On Wed, 2009-03-11 at 14:49 +0100, Martin Schwidefsky wrote:
> From: Martin Schwidefsky <[email protected]>
>
> On s390 the /proc/pid/pagemap interface is currently broken. This is
> caused by the unconditional loop over all pgd/pud entries as specified
> by the address range passed to walk_page_range. The tricky bit here
> is that the pgd++ in the outer loop may only be done if the page table
> really has 4 levels. For the pud++ in the second loop the page table needs
> to have at least 3 levels. With the dynamic page tables on s390 we can have
> page tables with 2, 3 or 4 levels. Which means that the pgd and/or the
> pud pointer can get out-of-bounds causing all kinds of mayhem.
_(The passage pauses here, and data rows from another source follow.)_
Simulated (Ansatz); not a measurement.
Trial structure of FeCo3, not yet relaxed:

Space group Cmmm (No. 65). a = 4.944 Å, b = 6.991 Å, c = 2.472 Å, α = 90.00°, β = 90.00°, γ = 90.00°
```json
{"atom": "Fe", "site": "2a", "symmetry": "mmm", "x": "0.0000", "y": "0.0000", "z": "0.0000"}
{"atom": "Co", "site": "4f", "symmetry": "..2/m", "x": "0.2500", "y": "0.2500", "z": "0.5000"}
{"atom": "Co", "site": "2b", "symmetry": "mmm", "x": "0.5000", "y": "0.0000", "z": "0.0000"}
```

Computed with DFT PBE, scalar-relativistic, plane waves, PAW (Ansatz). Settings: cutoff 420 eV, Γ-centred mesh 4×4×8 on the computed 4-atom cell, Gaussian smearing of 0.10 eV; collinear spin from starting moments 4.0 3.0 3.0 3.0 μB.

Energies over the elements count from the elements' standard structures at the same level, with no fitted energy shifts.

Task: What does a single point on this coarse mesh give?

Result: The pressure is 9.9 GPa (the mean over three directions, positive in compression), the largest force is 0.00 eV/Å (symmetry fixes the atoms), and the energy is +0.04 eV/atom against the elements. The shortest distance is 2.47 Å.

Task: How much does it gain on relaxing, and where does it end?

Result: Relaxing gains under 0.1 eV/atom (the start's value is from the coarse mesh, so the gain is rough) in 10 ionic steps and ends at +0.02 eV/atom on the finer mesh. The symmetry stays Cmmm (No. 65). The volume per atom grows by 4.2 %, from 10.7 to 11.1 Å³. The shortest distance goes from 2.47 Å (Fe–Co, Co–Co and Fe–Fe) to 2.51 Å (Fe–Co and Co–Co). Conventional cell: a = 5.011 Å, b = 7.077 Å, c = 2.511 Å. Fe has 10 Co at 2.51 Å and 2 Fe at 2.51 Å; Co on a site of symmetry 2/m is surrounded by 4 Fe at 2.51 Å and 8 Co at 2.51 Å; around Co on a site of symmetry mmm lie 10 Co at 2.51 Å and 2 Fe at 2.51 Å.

Not sure why this should be a problem without delving into the S390
code. After all, x86 has 2, 3, or 4 levels as well (at compile time) in
a way that's transparent to the walker.

> The proposed solution is to fast-forward over the hole between the start
> address and the first vma and the hole between the last vma and the end
> address. The pgd/pud/pmd/pte loops are used only for the address range
> between the first and last vma. This guarantees that the page table
> pointers stay in range for s390. For the other architectures this is
> a small optimization.

I've gone to lengths to keep VMAs out of the equation, so I can't say
I'm excited about this solution.

--
http://selenic.com : development and support for Mercurial and Linux

2009-03-12 08:37:08

by Martin Schwidefsky

[permalink] [raw]
Subject: Re: [PATCH] fix/improve generic page table walker

On Wed, 11 Mar 2009 12:24:23 -0500
Matt Mackall <[email protected]> wrote:

> On Wed, 2009-03-11 at 14:49 +0100, Martin Schwidefsky wrote:
> > From: Martin Schwidefsky <[email protected]>
> >
> > On s390 the /proc/pid/pagemap interface is currently broken. This is
> > caused by the unconditional loop over all pgd/pud entries as specified
> > by the address range passed to walk_page_range. The tricky bit here
> > is that the pgd++ in the outer loop may only be done if the page table
> > really has 4 levels. For the pud++ in the second loop the page table needs
> > to have at least 3 levels. With the dynamic page tables on s390 we can have
> > page tables with 2, 3 or 4 levels. Which means that the pgd and/or the
> > pud pointer can get out-of-bounds causing all kinds of mayhem.
>
> Not sure why this should be a problem without delving into the S390
> code. After all, x86 has 2, 3, or 4 levels as well (at compile time) in
> a way that's transparent to the walker.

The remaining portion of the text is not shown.